Reverend Norv wrote:Des-Bal wrote:
That what people call "faith" often isn't. That what they call "belief" is more likely "belief in belief" belief in the idea that they believe and the religious are often just non-practicing atheists.
Some folks definitely are in this category. Others aren't. And still others change: I've been both in my life. Sometimes I'm both in the course of a single day.
But it's worth remembering that in Latin, for example, credo does not mean "I know," or even "I trust" - in the way that we know or trust that an apple will fall when we drop it. It is a compound of the roots cor and do. It means, literally, to give one's heart to something.
Faith isn't knowledge. It's relationship: the process of falling in love with God. And like any relationship, doubt and fear and silence come back again and again, and sometimes you wonder if there's anything really there at all, or if it's all just habit and self-delusion. And when that happens, just like in a marriage, you perform love instead of feeling it. Anyone who is prepared to be painfully honest about their own relationships with those they love will recognize that.

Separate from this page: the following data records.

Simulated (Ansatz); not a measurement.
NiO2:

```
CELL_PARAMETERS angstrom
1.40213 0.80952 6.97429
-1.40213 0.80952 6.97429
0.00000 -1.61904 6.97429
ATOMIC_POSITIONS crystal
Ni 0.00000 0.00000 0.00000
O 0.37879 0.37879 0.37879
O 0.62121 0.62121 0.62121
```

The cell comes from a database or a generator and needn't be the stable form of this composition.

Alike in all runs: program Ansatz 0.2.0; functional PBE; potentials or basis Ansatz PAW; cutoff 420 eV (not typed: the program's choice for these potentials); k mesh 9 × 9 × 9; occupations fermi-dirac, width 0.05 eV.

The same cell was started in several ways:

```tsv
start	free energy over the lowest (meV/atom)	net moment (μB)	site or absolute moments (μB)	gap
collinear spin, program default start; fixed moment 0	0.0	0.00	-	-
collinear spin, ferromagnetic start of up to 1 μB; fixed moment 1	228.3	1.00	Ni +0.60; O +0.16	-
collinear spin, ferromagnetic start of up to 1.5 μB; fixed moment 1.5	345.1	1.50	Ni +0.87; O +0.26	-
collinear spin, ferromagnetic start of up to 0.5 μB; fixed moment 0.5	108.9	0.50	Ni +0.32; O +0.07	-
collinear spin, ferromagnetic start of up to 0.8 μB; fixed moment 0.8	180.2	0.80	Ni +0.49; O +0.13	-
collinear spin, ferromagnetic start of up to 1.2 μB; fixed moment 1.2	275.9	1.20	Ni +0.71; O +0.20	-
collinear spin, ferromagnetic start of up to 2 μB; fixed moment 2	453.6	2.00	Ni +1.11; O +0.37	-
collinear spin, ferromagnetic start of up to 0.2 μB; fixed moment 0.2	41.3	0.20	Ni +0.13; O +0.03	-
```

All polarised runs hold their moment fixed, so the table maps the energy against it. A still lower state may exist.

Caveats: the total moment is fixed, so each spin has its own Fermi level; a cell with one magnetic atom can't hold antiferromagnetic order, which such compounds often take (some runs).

But that doesn't mean that the relationship is fake. The fact that sometimes you play the part doesn't mean that everything is play-acting; the fact that you still feel lonely or wracked by doubt doesn't mean you aren't giving your heart to God. Life's more complicated than that. You can play the part in the morning, and weep with joy by evening. Because the point is not whether you trust completely; the question is not whether you're as free of doubt as you pretend. The point is to keep choosing to fall in love with God, day by day, with all the sincerity you can manage in a world of confusion and pain and doubt. If you can do that, then in my book, that's a true and living faith.
Just my two cents, from experience. I'm not trying to change your mind, just to suggest another way of seeing this issue.